Debt-financed fiscal stimulus in South Africa
Debt-financed fiscal stimulus programmes directly stimulate aggregate demand through government expenditure or tax cuts, but their effectiveness is highly dependent on direct crowding out of private sector expenditure, spillover effects to the private sector through a higher risk premium on interest rates, and the interaction between fiscal policy and monetary policy.
Using an open-economy fiscal dynamic stochastic general equilibrium model, we identify the effect of six different fiscal policy instruments (consumption spending, investment spending, transfers, consumption taxes, capital taxes, and labour taxes) on short-term and long-term (nominal and real) interest rates. These disaggregated expenditure and revenue shocks raise long-term real yields between 18 and 29 basis points, but there are non-negligible differences in the dynamic responses to each fiscal instrument.
Our main findings suggest that, in the context of fiscal sustainability, an investment-driven debt-financed fiscal stimulus programme would reduce the government debt-to-GDP ratio, especially in periods of economic slack when monetary policy would typically be more accommodative.
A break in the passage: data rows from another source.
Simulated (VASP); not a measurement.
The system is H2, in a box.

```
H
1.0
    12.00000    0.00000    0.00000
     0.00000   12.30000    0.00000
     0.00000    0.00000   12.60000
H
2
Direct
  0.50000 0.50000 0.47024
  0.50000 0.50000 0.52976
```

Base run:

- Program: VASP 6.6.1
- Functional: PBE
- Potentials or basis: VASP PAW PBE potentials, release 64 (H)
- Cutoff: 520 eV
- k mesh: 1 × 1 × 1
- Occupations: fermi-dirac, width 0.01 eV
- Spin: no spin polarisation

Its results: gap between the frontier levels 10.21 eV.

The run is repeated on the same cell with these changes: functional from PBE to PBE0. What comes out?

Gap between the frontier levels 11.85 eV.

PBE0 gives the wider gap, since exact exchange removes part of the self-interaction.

In fact, since the global financial crisis, monetary policy has reduced the burden of fiscal adjustment in response to rising debt and a rising risk premium. But further shocks to the risk premium could offset any gains from the current stance of monetary policy (for example, a credit rating shock raises the long-term government bond rate by 155 basis points).
We conclude that if fiscal policy remains unsustainable a negative feedback loop between increasing debt-servicing costs (through a higher risk premium) and rapid debt accumulation may push the country into a sovereign debt crisis and economic distress.